Comment by ekelsen

10 months ago

now try the same experiment in 1 billion dimensions.

2 comments

ekelsen

It's unclear if increasing the dimensionality is in itself a challenge, provided that the objective function is still convex with a unique global minima -- like these somewhat problematic Rosenbrock test objective functions used in examples in the article.

On another hand, if the objective function is very multimodal with many "red herring" local minima, perhaps an optimiser that is very good at finding the local minima might do worse in practice at globally optimising than an optimiser that sometimes "barrels" out of the basin of a local minima and accidentally falls into a neighbouring basin around a lower minima.

I ran a few numerical experiments using scipy's "rosen" test function [1] as the objective, in D=10,000 dimensions. This function has a unique global minimum of 0 which is attained at x* = 1_D. I set the initial guess as x0 := x* + eps_i, where for each element i=1,...d, eps_i is noise sampled from N(0, 0.05)

Repeating this over 100 trial problems, using the same initial guess x0 across each method during each trial, the average number of gradient evaluations required for convergence was

  'cg': 248
  'l-bfgs-b': 40
  'm-001-99': 3337

All methods converged in 100 / 100 trials.

m-001-99 is gradient descent with momentum using alpha=0.001 and beta=0.99 . Setting alpha=0.002 or higher causes momentum to fail to converge. The other two methods are scipy's cg & l-bfgs-b methods using default parameters (again, under the hood these two methods rely on a port of MINPACK2's dcsrch to determine the step size along the descent direction during each iteration, they're not using momentum updates or a fixed step size). I used l-bfgs-b instead of bfgs to avoid maintaining the dense D*D matrix for the approx inverse Hessian.
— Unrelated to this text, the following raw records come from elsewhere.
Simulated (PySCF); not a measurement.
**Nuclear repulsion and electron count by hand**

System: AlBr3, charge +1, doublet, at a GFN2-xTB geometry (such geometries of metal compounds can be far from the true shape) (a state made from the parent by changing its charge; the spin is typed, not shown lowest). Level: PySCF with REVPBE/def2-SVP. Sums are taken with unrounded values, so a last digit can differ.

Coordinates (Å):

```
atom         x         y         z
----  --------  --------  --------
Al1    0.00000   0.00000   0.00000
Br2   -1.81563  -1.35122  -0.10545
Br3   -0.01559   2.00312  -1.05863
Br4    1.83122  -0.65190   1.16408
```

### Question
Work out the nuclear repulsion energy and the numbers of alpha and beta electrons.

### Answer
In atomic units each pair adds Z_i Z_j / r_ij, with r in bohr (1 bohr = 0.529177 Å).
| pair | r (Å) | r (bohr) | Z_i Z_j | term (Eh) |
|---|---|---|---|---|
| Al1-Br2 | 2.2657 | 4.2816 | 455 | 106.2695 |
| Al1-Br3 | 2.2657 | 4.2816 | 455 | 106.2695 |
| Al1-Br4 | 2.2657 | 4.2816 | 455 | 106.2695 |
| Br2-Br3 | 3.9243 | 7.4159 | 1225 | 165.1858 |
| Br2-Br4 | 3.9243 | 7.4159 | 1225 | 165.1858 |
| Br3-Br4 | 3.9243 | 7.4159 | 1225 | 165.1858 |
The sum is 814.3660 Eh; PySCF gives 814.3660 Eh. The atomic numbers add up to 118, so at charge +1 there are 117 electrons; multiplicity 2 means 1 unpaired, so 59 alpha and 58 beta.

One point in momentum's favour was robustness to higher noise levels used to generate the initial guess -- if the noise level used to define the initial guess x0 is increased to N(0, 1) then I see the cg & l-bfgs-b methods fail to converge in around 20% of trial problems, while momentum fails a lower fraction of the time provided the fixed step size is set small enough, but still requires a very large number of gradient evaluations to converge.

[1] https://docs.scipy.org/doc/scipy/reference/generated/scipy.o...

ekelsen 10 months ago

Perhaps you took my comment too literally. Try it on a real neutral network, it doesn't work.